The novel’s main focus is the environment. The stories of the various characters, while seemingly unrelated at first, are drawn together through a shared relationship with the environment and a desire to avert the rapid deforestation occurring around the world. There are those who choose to act in a direct manner (Nick, Olivia, and the other protestors) and those who choose to act in their own, subtler fashion. Of the latter characters, for example, Neelay tries to replicate his fascination with the environment in a video game, while Dorothy and Ray allow their garden to become overgrown and wild. The actions of each characters reflect a growing belief in the importance of environmentalism and the essential need to act.

The character who best embodies this theme is Patty. For years, she preaches about the vitality and the importance of forests. She is an academic environmentalist whose ideas were too far ahead of her time; scorned and abused by the academic community, she wandered the country only to find validation and huge success in later life. As environmental conditions worsen, her work becomes even more important. She dedicates her life to environmentalism even though she suffers for her beliefs. Her book connects with characters and converts them to the cause. She is the text’s central figure of environmentalism, the preacher around whom the entire theme pivots. Patty’s actions are, in many ways, the idealized form of environmentalism—right up to her death. She makes the ultimate sacrifice for her cause to demand the world’s attention.

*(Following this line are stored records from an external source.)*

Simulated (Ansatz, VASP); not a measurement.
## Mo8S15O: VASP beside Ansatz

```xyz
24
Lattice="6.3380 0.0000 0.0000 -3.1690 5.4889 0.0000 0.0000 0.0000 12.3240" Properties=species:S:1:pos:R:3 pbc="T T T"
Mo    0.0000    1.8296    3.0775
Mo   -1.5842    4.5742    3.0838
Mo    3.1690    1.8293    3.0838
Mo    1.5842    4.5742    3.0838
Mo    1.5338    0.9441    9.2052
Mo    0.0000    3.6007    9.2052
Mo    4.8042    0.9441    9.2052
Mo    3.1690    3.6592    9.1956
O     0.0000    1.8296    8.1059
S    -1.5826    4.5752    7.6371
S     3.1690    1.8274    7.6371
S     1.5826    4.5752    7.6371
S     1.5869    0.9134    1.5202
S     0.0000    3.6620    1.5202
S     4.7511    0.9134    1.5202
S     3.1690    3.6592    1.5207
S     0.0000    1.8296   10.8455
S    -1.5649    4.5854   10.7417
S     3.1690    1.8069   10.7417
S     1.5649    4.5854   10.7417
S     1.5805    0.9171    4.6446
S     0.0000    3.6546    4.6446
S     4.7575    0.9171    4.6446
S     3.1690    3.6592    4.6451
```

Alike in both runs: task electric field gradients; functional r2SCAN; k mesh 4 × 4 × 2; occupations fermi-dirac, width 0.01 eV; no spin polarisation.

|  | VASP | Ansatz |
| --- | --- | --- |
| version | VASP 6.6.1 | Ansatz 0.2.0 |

The pervasiveness of environmentalism is found in its various outlets. Characters express the theme in many ways. They blow up logging machinery and spend a year camped at the top of a redwood tree; they let their garden grow untamed, the way nature should be; they try to replicate nature’s bounty in a video game. All these methods lead back to the core theme of environmentalism and the importance of stopping the rapid deforestation and decline in the planet’s ecological welfare. The text preaches the importance of environmentalism while providing the reader with many different interpretations of practices that may or may not help the cause. 

The Value of Human Sacrifice

If environmentalism is the main theme, then the value of human sacrifice operates in tandem with it. Characters recognize the importance of the message they are preaching and prepare to sacrifice themselves (literally and figuratively) to convey this message as strongly as possible.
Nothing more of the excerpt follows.